Aminata is taught how to read by one of the other slaves on the plantation. When she is sold to a Jewish merchant, he continues her education, encouraging her to speak the Queen's English, improve her reading and learn how to how to handle money and the books. Aminata is helped by a free slave during a visit to New York with the merchant. As tensions rise between the British and the Americans Aminata is asked to assist the British compile The Book of Negroes- — a record of Black British loyalists promised freedom and passage to British North America.

The Book of Negroes is a little unknown part of Canadian history. This book's records descriptions and information on African American slaves who fought for the British Crown in the American Revolution. These free slaves were then relocated to Nova Scotia, becoming the first Black community in Canada. Others moved on, via the auspices of the Sierra Leone Company, to Sierra Leone, where they formed the original settlers of Freetown and founded the Krio people. As a Canadian, born and educated in Canada, I was completely unaware of this piece of history until I read the book.

Life in Nova Scotia was encountered with many of same racist attitudes these former slaves had faced in the United States.

Aminata returns to Africa even though the risk of enslavement still exists. Here she meets British abolitionists, who use her as the mouthpiece to end slavery.
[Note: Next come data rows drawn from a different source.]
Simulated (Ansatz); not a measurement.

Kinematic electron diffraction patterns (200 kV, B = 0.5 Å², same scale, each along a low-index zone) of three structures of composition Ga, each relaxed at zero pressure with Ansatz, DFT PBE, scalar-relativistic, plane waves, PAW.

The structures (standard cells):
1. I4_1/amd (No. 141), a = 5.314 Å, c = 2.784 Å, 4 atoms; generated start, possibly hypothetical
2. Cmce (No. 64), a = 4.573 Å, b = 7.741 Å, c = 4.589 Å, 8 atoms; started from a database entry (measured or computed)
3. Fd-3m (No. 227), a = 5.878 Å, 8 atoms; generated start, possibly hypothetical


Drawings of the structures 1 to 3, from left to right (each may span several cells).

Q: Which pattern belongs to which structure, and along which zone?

This story is truly an amazing combination of history and emotion. Hill tells a memorable story that captures Aminata's desire and dream to return to her homeland. This was one of my favorite reads of 2009. It amazed me that I had never heard of the Book of Negroes or the first Black community in Canada. I was fascinated that a book actually exists recording free slaves that were loyal to the Loyalists. Quite simply I was enthralled by the story of Aminata, and her desire and will to escape slavery.

Born in Toronto in 1957, Hill is the son of a black man and a white woman, civil rights activists Daniel and Donna Hill. His African Canadian heritage and mixed race identity frequently inform his writing. The Book of Negroes is his third novel, following Some Great Thing (1992) and Any Known Blood (1997).

Hill came upon the idea for The Book of Negroes in a book he borrowed from his parents about 20 years ago. The Black Loyalists, written by historian James Walker and published in 1980, tells how black Americans settled in Nova Scotia after serving the British in the Revolutionary War. Walker described how many of these men and women later abandoned harsh racism in Nova Scotia for life in Sierra Leone. Canada, Hill learned, was home to the world’s first “back to Africa” movement. What most captured his imagination, however, was this single, astonishing fact: A number of the blacks traveling to Sierra Leone had originally been born in Africa.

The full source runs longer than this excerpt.